Energy Transition and Climate Justice in the Mediterranean: A Comparative Analysis of Catalonia, Corsica and Sardinia

Friday, 11 July 2025: 11:45
Location: SJES027 (Faculty of Legal, Economic, and Social Sciences (JES))
Oral Presentation
Niccolo BERTUZZI, University of Parma, Italy
The energy crisis, closely tied to climate change, is one of the most urgent challenges of current times. It stems from fossil resource depletion, geopolitical tensions, and the environmental impact of energy consumption. Recent efforts have focused on increasing energy efficiency and adopting renewable or low-carbon sources within a capitalist and developmentalist paradigm. This approach, promoted by transnational governance and backed by nation-states and financial groups, aims to decouple environmental damage from economic growth without addressing mass production and consumption patterns.
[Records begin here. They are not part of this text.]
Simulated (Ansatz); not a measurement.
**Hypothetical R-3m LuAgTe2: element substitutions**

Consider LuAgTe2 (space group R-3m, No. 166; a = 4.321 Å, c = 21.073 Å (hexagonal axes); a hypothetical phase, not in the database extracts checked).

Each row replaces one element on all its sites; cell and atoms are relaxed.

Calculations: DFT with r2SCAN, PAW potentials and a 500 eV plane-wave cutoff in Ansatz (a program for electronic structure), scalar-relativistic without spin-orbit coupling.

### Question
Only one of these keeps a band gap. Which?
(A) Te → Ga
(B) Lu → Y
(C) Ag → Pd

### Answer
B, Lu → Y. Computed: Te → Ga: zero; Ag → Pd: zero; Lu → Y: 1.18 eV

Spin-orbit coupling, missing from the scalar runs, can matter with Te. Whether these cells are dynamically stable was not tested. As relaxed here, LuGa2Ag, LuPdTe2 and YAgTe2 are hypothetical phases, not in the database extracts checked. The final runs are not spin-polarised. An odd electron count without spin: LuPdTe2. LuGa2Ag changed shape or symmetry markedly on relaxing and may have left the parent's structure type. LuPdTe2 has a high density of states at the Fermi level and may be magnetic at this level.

However, at the local level, the ecoclimatic crisis and energy transition aren't always seen as urgent. This is partly due to a perceived disconnect from (supra)national institutions and widespread distrust of 'official' science. Green capitalism solutions, favored by cosmopolitan elites and progressive political circles, have faced opposition from social movements and civil society, including in the Mediterranean. In this region, both political and environmental conditions, like desertification and drought, have fueled resistance to top-down solutions.

This paper examines Catalonia, Corsica, and Sardinia, exploring how political actors like social movements, unions, and political parties frame the ecoclimatic crisis and energy transition. These regions, while geographically close and climatically similar, have distinct political and autonomist/independentist/ethnonationalist traditions. However, in all three regions, tensions between nation-state visions and local autonomy/independence reveal perceptions of "internal colonization," now extending to energy and environmental issues.

By analyzing interviews with autonomist and independence party representatives and supporters from civil society and social movements, the study highlights different justice frames: in Sardinia, a distributive justice frame focused on sovereignty and gathered around citizens committees; in Corsica, a procedural justice frame led by formal NGOs and nationalist parties; and in Catalonia, an intergenerational justice frame centered on sufficiency discourses and degrowth policies. These frames reflect the complex relationship between energy transition, decolonial struggles, and local autonomy/independence in each region.